Centenary of the death of Rose Edwards, munitionette

Today a group of relatives and friends of G.B. Edwards gathered in Plumstead Cemetery, South East London to commemorate the centenary of the death of his step-sister Rose who died in 1917, whilst working as a ‘munitionette’ in Woolwich.

Whilst researching the life of G.B. Edwards for Edward Chaney’s biography Genius Friend , we discovered that before marrying Gerald’s mother, his father, Tom Edwards, had been married to Louisa Simon. Louisa, had died before 1892, but little was known about what had happened to their two surviving daughters, Kathleen and Rose, Gerald’s step-sisters.

We soon found that Kathleen had married Augustus Thoumine in Guernsey, and had two children – and we were fortunate to track down her grand-daughter, Sarah Inman, who was delighted to learn of her connection to Guernsey’s great novelist.

But what had happened to Rose remained a mystery until Susan Ilie (of Guernsey Ancestry) came upon an article by Liz Walton Guernsey Women in the Great War on the Channel Islands and the Great War website. This contained an account of a woman called Rose Edwards who had died whilst working as a munitionette in Woolwich.

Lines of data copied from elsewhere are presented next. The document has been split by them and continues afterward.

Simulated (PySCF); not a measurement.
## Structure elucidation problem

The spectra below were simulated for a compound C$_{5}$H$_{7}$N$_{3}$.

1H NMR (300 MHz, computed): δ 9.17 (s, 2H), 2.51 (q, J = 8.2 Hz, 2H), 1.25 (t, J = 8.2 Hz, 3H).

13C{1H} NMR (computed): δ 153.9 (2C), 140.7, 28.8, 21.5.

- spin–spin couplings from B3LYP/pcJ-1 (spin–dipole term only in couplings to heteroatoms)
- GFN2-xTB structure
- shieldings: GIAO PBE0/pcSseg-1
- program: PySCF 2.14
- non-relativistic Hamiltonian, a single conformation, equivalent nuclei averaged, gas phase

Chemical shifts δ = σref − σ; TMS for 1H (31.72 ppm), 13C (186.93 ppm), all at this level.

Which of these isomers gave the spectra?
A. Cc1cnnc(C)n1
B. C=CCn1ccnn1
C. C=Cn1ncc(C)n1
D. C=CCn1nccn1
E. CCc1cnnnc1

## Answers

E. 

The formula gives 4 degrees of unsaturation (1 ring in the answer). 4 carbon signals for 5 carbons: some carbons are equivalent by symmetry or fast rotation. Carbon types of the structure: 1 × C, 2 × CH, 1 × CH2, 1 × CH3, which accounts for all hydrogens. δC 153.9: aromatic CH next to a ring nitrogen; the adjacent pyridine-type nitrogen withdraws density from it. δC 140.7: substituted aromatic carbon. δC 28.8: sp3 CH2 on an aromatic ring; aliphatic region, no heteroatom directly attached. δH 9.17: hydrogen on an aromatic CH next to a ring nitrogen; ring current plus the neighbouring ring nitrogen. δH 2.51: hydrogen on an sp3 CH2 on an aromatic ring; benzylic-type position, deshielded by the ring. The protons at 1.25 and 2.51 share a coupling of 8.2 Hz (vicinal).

The source for this was a sad story in the Guernsey Press on 24 February 1917, under the heading ‘Death of a Guernsey War Worker: the Late Miss Rose Edwards’:

The death occurred in Woolwich on February 13, of Miss Rose Edwards, youngest daughter of Mr Thomas Edwards of ‘Hawkesbury’, Braye-road. Miss Edwards who was 31 years of age, left Guernsey two years ago for England, and took up war work a year ago at Woolwich Arsenal. One evening at the opening of this month she was passing over a bridge with some other employees, when two girls slipped, one breaking her hip and the other a leg. Miss Edwards assisted the girls till the arrival of an ambulance, but caught a chill, which caused her death. The funeral took place at Plumstead Cemetery on Saturday February 17 among those present being Mrs Gus Thoumine, of the Arcade, sister.

Sarah visited the cemetery to discover that poor Rose’s grave had fallen into disrepair, and arranged for its renovation.

Ebenezerologist, Jane Mosse, discovered that the Allsop family also had a daughter working as a munitionette (possibly one of the girls involved in the accident referred to in the newspaper article), and they had arranged for Rose’s burial in their family plot.

So today, precisely a century to the day after Rose’s death, Sarah’s family, descendants of the Allsop family, Edward Chaney and Steve Foote gathered in Plumstead Cemetery to mark the unveiling of the restored grave.

To mark the occasion, Sarah read a passage from The Book of Ebenezer Le Page, which seemed a fitting conclusion to a century between when Rose had died alone during the dark days of World War I, and when she had been reunited with her family.

On War Service

We also noticed a small emblem engraved on the front of the grave – which is an ‘On War Service Badge’ which munitionettes would have been entitled to wear to show the active role they were playing in the war effort. (For more details see the Imperial War Museum page ‘On War Service’ Badges).